Triplea: Bots disappear from lobby after 48 hours

Created on 24 Sep 2018  路  32Comments  路  Source: triplea-game/triplea

@DanVanAtta @ssoloff @RoiEXLab @ron-murhammer
https://github.com/triplea-game/triplea/issues/4094

Problem Urgent

Most helpful comment

The root cause is #3676 (1.9.0.0.10937).

What's happening is, on the second and subsequent times the lobby watcher is created, the triplea.lobby.host and triplea.lobby.port system properties are not set because they were cleared during the first lobby watcher creation. InGameLobbyWatcher#newInGameLobbyWatcher() returns null in this case.

The code removed in #3676 would save these system properties to "temporary" system properties, which were conveniently restored between shutting down the previous lobby watcher and starting the new lobby watcher. That is, the lobby host and port properties would be available on the second newInGameLobbyWatcher() call, so that it returned a non-null reference.

All 32 comments

I put a copy of the JDK on the Atlanta bot server under the admin account. Unfortunately, I can't run any of the tools (e.g. jstack) to grab thread dumps because I can't run the tools as the triplea user due to sudo not being configured for those paths.
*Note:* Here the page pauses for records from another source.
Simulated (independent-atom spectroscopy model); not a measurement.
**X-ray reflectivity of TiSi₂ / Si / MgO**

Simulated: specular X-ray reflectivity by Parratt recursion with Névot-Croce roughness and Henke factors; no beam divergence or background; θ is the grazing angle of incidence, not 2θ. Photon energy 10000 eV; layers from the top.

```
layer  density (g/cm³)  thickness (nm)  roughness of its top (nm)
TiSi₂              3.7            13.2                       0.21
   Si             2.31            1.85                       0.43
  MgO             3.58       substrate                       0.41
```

I'm going to be AWK for a few hours if anyone with access wants to give it a try.

I can sudo it @ssoloff just tell me what to run

@prastle Sorry, don't have time to explain in detail right now. See if this tutorial helps. If not, I'll check in later today.

I would say if you can't get the thread dumps, go ahead and reboot all the bot servers except for one of them, so we have some frozen bots that we can analyze later.

To be clear just PM the commands you want run on the forum
@ssoloff or ssh in as admin with your sudo.

triplea user no longer has those powers. and ok
I will see what I can do

@ssoloff admin has the functions you need sadly I don't know which pid I need. Lobby is slow ill refire some if needed but atm leaving for you to look at. SSH in as Admin should work for you. Or perhaps it's just my old sudo account password still works as sudo.

sadly we are now down to 6 bots out of 28
I will refire some
@ssoloff
refired 6 of 7 London bots
I also refired Atlanta other two are yours to disect

Please note it took 9 minutes to parse maps

I logged in to the Atlanta and Tokyo bot Linodes as root using the Lish console, from which I was able to su into both the admin and triplea accounts. I've attached thread dumps for bots 401 and 601. When I checked the lobby, 401 was connected, while 601 was not. So I'm assuming @prastle had already restarted the Atlanta bots but the Tokyo bots were left in the MIA state from earlier.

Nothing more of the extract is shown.